Rose - posted on 08/18/2015 ( 1 mom has responded )
I am new at this "support group" stuff! I have three children 21, 19, 15 my oldest being my daughter. Two years ago she went away to college (only 30 min away- 40 miles) she moved in with my mother, it really didnt hit me that I would miss her the way that I did, until one day as I was doing laundry I went into her bedroom to put some things away when it hit me...like a pail of ice water! My little girl, my best friend was not there to have conversations with, to laugh about any little thing, to have girls day out to share our thoughts, to hear her dreams, to answer her questions about little things, big things! I missed her. She would call me and we would talk, but it just wasnt the same. I would go and see her when I could and she had time from her part time job or study get togethers with her college friends. I felt left behind,
She returned home, missed home to much and I could see the mature/independent young lady she had become and Im sure that she appreciated me and any advice or home cooked meal that I made. i was happy to have her home again my bestfriend!

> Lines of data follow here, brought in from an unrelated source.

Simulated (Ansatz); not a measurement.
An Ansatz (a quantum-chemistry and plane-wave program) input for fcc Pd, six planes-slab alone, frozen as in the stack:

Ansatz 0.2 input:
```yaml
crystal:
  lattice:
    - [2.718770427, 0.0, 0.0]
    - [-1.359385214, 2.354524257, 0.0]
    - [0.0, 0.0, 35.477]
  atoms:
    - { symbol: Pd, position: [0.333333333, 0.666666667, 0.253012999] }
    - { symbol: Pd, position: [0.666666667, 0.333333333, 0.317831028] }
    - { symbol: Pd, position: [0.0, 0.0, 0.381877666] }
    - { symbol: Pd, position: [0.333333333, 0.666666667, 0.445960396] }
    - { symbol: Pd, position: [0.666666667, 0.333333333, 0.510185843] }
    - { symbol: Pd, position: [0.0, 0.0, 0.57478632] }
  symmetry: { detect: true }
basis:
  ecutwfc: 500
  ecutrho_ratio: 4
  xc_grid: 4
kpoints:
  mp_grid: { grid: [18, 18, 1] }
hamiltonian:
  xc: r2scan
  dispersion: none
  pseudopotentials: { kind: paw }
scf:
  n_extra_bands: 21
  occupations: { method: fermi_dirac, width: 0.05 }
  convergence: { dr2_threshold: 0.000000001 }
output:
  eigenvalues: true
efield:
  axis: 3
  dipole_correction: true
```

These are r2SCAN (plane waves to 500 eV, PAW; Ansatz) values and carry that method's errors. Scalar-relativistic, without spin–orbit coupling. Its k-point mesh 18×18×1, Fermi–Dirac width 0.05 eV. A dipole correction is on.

Well now my son has left and I know that it is for his own good, its a great job opportunity, making very nice money, it has hit me twice as hard as when my daughter first left home. He too will be staying with my mother, but it seems that the connection between a mother and a son is so extremely closer!
He is such a loving soul, so sensitive but yet so strong, he is demonstrating to be so indipendent and perhaps that is what makes me miss him even more...he wont miss me. I cried and I really felt left behind wondering now what do I do with myself, I have my husband their father but it just seems that men dont feel what we moms feel when it comes to our children...no understanding there!
My son also has a girl friend that he talks with but I tell him that he is too young to consider settling down...if that is the direction the girl is going in. So knowing that he is on his own, knowing that he wont be here to hold a conversation with, to hear his challenges at work, his hopes and dreams, his concerns, to just feel his hugs and hear him tell me "I love you mom" really crushes me! I dont know what to do without my son.
I tell myself that one day they will all be gone, and I pray that they will find a partner that loves them, supports their dreams or joins them in that path to success, that will hold their hands when they are down and confused and will always tell them "I love you" and mean it because they are the most important thing in this UNIVERSE to them as they are to me!
I pray that I live long enough to see this all take place but right now, right this very moment I feel like I have lost my #1 cheerleader!! That is what my son is to me, he has always been my biggest supporter with my cooking, venturing into new cooking ideas/styles, has always loved my strong no nonsense attitude, he would always feel confident when around me.
I guess its easier said than done when your children finally spread their beautiful wings and fly way. When all of their life, my life too, I have spent thinking of them, their next move, their next goal, their next everything, our dreams and asperations are left on the back burner so that they may make theirs with mommy at their side directing traffic.
I still have dreams and plan to move foreward with them all, but its just this very moment that I cant seem to wrap my head around my feeling of loneliness.
My youngest son tries to keep me entertained and I am busy with him and his homework, sports and my daughter and her job and her school. I do have things to do but we are so used to having ALL of our babies around us or at least know that they will be home after work/school to hear how their day went. I think that what I will miss the most is not being involved in his decision making, advisor role that I had, that he may not want or have time to hear...god please fill my days with peace of mind, patience so that I may rely on my son remembering the advise given when making decisions for his future and to give me great health so that I may be present to see his outcome.